The Balkans – Pawns of the Great Powers

(April 1941)


From The Militant, Vol. V No. 17, 26 April 1941, p. 5.
Transcribed & marked up by Einde O’ Callaghan for the Encyclopaedia of Trotskyism On-Line (ETOL).


Bourgeois writers of history, when they spoke unguardedly, and therefore frankly, called the Balkan or Eastern Question “the problem of filling up the vacuum created by the gradual disappearance of the Turkish Empire from Europe.” In this manner of posing the “problem” there was not a trace of thought given to the Balkan peoples themselves. Long before Hitler was born, the Concert of Europe – was there ever a more ironic name for it? – moved diplomatically to carve up the Balkans among the great powers.

The first great rivals for the inheritance of the Sick Man of Europe (so they called the Sultan) were England and Czarist Russia. Russia wanted Constantinople and an outlet to the sea. England wouldn’t have minded that so much, except that she already possessed India. Hence she dared not tolerate any power having a hold on the Mediterranean which might dominate her lifeline to India and the Far East.

Each of the great powers was anxious to become the “protector” of the small Balkan nations. The Czar was the first protector and in true gangster fashion exacted his price. But in the Crimean War, England muscled in and took over the protection. Today it is Hitler who shoulders aside England, as well his ally Italy, to become the “protector.”
 

It Was Also Napoleon’s Strategy

Hitler is following closely in the footsteps of Napoleon. The latter said: “Really to conquer England we must make ourselves masters of Egypt.” By this Napoleon meant breaking the sea route in the Mediterranean that was a matter of life and death to British imperialism.

The first World War was fought over this same issue when Germany attempted to build the strategic Berlin-to-Bagdad Railway. This would have brought the Kaiser close to the Suez Canal. Now Hitler again wishes to use the Balkans as the stepping-stone to Suez. In the last war Germany wished to gain complete domination of Europe in order next to break up the British Empire. Hitler has followed the same formula, thus far with much greater success.

People who do not understand the working of imperialism in the small nations wonder why Hitler was so successful in keeping the Balkan states apart and swallowing them one at a time. In this Hitler merely inherits the “benefits” derived from the intrigues of all the imperialist powers of Europe. If the Balkan countries had been able to unite in an economic and military Federation, they might have held off all the imperialists. Many a Balkan statesman, even among the bourgeoisie, dreamed of achieving such a union.
 

Why No Balkan Federation Existed

But every time a move was made in this direction the big powers used every machination to frustrate it. We take a few among innumerable examples. In the first Balkan War, Serbia, Greece and Bulgaria formed a League to gain complete independence from Turkey. They were successful, but at the end of the war Germany stepped in and cleverly set the allies against each other by offering support to Greece and Serbia to seize Macedonia, which was predominantly Bulgarian. This brought on the Second Balkan War of 1912–13. To cap matters Germany attracted Bulgaria to her side in the first World War by then holding out the reward of righting the wrong done her!
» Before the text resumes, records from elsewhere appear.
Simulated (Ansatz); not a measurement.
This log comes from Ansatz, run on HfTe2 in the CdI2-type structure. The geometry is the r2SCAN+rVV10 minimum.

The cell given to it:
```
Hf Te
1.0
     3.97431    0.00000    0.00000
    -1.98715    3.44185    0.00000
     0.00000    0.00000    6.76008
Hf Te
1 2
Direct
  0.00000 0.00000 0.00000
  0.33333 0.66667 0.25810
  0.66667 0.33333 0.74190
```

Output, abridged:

In 1923, when the peasant leaders, Stambuliski in Bulgaria and Raditch in Yugoslavia, tried to settle their countries’ disputes peacefully and, form an alliance, Mussolini found all his plans disturbed. He had a hand, with the army clique of Bulgaria, in bringing about the assassination of Stambuliski through the use of the Macedonian terrorists in his pay.

Thus the history of the Balkans shows nothing more clearly than the impossibility of the Balkan peoples to live their own lives while imperialism is master in Europe. Imperialism reaches down right to the heart of the small countries of Europe. It lays hold of the financial and banking interests which are tied up closely with the interests of the bigger bankers of the capitalist powers. Through its economic domination it also controls the major political parties and the governments set up on the basis of these parties. Often each party is in the pay of a different imperialist power. The only recourse of the native bourgeoisie is to gravitate from the orbit of one of the powers to that of the other. Its bargaining power lies only in the fact that rival imperialists bid against each other for influence.
 

Only Socialism Can Save the Balkans

It is this interference by powerful outside forces that has made of the Balkans the most unstable section in the world, the powder keg of Europe. Internal stability is unthinkable in small countries where all the complicated lines of diplomacy cross and recross. The Balkans, as backward countries under the yoke of a native feudal-capitalist ruling class, could not possibly withstand the enormous pressure exerted from outside. The fierce class struggles in the Balkan countries, unable to culminate in proletarian revolution, have resulted in army and monarchical dictatorships.

Hitler has for the time being seized hold of the Balkans and he will attempt to adjust their economy to suit that of Germany. But that will depend on his ability to force the peasants to work their fields for him, so as to supply the grain and other foods that Germany got previously from the Balkans. But these peasants have for years been accustomed to a Balkan jacquerie – peasant warfare. They will now transfer this from a fight against the native oppressors to a fight against Hitler. The Balkan Question will remain. Its only solution is the formation of the Socialist United States of Europe.